Matthew Henry brings his Afro-Cuban jazz sextet to Jazz St. Louis
Matthew Henry, director of percussion studies and associate professor of music at the University of Missouri–St. Louis, led an evening of Afro-Cuban-influenced jazz when the Agbara Sextet performed at Jazz St. Louis last week.
Henry teamed up with Adaron Jackson, director of jazz studies at UMSL; Zeb Briskovich, jazz bass instructor for Southern Illinois University; and several of his former students, Desiree “Dez” Jones, Dustin Shrum and Kwanae Johnson; to play two nights at Jazz St. Louis last week to showcase and celebrate the fusion of African and Cuban influences on jazz.
Henry has been researching the genre, and taken four trips to Cuba, with another planned in the near future. During those trips, he studied the religious drumming based on the Yoruba people of Nigeria. Yoruba drumming, traditionally, is used as a form of communication between humans and spirit. Henry formed the sextet Agbara, named for the Yoruba word for vigor, energy and power, to put what he learned into practice and welcomed the opportunity to play at the Grand Center venue.
“The purpose of this project is basically for me to put my research into Afro-Cuban culture onto the stage,” Henry said.
The evening was dubbed “UMSL Night at Jazz St. Louis” to welcome students, faculty and staff to enjoy the performance. Deborah Godwin, senior director of development in the UMSL College of Arts and Sciences, did just that.
“It was a great show,” she said. “The performance far exceeded my expectations. I was so proud of our music graduates and our faculty.”
The set included selections from well-known jazz artists such as Roy Hargrove and Dizzy Gillespie, with a cover of the trumpeter’s “Night in Tunisia,” as well as other musicians who are better known among jazz aficionados including Alfredo Rodriguez and Arturo Sandoval. After playing “Mambo Influenciado,” an up-tempo Latin folk tune by Chucho Valdes, Henry, who has been teaching at UMSL for nearly 20 years, became emotional.
“We have to carry on the values we possess,” he told the audience, referring to the night’s theme of cultural celebration and inclusion. Henry even recruited another former student from the audience, Jacob Brewer, who graduated last fall with a BA in music, to play a solo on the congas.
“It was so fun being able to perform on that stage with such great musicians and instruments,” Brewer said. “Something awoke in me when I started to play and it felt like it was just me and the drums on that stage.”
Along with being entertained, Henry wanted attendees to learn a bit about African and Latin cultures, particularly as they pertain to culture and music in the United States.

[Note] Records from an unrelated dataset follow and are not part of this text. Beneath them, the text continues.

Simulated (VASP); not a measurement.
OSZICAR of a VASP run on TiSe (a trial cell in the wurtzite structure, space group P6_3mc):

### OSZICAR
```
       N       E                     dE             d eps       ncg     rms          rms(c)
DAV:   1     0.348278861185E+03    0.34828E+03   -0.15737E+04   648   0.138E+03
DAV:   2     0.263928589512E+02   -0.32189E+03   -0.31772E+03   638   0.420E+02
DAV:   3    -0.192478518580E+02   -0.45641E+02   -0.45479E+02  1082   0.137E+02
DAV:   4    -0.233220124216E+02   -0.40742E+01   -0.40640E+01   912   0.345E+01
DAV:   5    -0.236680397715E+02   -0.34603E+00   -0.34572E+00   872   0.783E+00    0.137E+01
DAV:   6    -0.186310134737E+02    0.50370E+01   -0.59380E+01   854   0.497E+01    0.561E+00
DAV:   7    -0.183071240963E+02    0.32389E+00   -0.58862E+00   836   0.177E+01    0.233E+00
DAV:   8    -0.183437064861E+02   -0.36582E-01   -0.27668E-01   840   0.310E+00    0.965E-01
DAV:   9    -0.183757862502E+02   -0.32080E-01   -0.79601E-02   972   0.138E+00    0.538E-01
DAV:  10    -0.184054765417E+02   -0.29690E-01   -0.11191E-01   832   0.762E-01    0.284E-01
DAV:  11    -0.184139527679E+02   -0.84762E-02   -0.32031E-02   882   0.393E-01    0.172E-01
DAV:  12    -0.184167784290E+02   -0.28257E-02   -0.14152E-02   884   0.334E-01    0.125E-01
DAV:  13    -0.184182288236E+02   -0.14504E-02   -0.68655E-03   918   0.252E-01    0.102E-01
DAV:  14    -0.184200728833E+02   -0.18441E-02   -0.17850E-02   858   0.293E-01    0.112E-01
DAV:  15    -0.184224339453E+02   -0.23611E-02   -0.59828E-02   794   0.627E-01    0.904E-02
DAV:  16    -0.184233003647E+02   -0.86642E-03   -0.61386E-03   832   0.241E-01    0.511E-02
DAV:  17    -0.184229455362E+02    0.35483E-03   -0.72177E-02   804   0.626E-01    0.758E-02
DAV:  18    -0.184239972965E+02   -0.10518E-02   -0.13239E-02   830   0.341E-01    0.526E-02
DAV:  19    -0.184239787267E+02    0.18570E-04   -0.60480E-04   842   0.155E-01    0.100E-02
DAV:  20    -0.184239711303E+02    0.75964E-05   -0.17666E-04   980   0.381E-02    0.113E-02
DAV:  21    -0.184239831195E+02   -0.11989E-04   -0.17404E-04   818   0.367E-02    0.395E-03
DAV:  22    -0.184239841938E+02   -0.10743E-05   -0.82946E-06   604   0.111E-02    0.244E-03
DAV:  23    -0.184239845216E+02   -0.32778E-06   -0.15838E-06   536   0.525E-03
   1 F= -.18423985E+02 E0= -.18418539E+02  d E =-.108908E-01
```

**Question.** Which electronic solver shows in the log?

“Every time I do one of these shows, I try to talk about why I wanted to put this together and the connection of African aesthetics inside of our practice of music in the United States,” he said. “I think you can learn that we all appreciate African aesthetics, whether we realize it or not. And basically, all of our pop music in the United States is African aesthetics on Western European instruments. So what you learn is maybe to appreciate the depth of culture regarding what goes into what we call Latin jazz and sort of honor those traditions in the best way possible.”
Philipe Linhares, a Brazilian native visiting St. Louis, attended the show and connected to the music.
“I loved it,” he said. “It was great. The rhythm – it reminded me of home.”